UFM-13 Lambada

In May 1996, the prototype UFM-13 was submitted to a rigorous program of flight tests and load tests, which included testing the wing to destruction (up to +12g's) at the Aeronautical Engineering faculty of Brno University.
All of the composite components are built in high quality molds, thus ensuring a much higher standard of accuracy and finish then is obtainable with any other method of construction. The materials used (imported glass and carbon fibre epoxy laminate of aircraft manufacturing grade) guarantee uniform qualities of strengh and lightness. The plane successfully passed the wing loading test carried out at the Aeronautical Engineering faculty of Brno University.
The wing-flaps, ailerons or flaperons and the elevator all feature automatic self-aligning connectors, which greatly facilitate quick assembly and de-rigging of the wings and tailplane. The wing spars are reinforced with carbon fibre and require no struts. They locate into each other and into the fuselage with great precision and are locked in place with just one steel pin. The whole operation is designed to be extremely simple and performed in a few minutes without tools. Once dismantled UFM aircraft can be easily transported on a special trailer, with the wings supported alongside the fuselage. The laminar wing profile SM 701 gives high performance in all phases of flight
A monocoque shell structure has been adopted to provide maximum strength-to-weight ratio and a streamlined form of exceptional smoothness and high-gloss finish, which accounts for the very low drag of this plane. The fuselage is largely tubular in section with several annular bulkheads, and the wings are a combination of a sandwich shell and a beam. The number of parts not contributing directly to the structural strength has been minimised, e.g. even the seats form an integral part of the fuselage.

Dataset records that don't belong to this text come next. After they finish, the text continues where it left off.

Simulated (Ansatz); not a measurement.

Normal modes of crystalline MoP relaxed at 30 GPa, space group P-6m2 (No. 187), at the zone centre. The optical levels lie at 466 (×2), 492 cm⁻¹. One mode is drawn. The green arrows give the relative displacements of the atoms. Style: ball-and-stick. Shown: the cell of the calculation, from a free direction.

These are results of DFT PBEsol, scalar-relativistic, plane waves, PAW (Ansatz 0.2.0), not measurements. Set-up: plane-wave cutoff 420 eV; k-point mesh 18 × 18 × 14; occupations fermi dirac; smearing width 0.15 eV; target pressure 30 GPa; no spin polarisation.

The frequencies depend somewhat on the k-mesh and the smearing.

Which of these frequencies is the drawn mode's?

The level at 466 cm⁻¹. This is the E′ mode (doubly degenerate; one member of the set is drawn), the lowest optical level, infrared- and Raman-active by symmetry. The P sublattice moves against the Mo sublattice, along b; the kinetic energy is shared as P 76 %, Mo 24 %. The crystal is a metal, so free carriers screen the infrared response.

The load test program was based on the Czech UL-2 regulations, however, due to the aircrafts high performance, several tests were carried out to the more demanding standards of JAR-22 and JAR VLA. Specifically wing gust loading and undercarriage load tests, among others, were proved at the higher standard. The initial arrangement of composite lay-up was calculated manually afterwhich a three-dimensional computer model of the wing and fuselage was created and used for the finite element analysis of static strength using the computer program MSC/NASTRAN.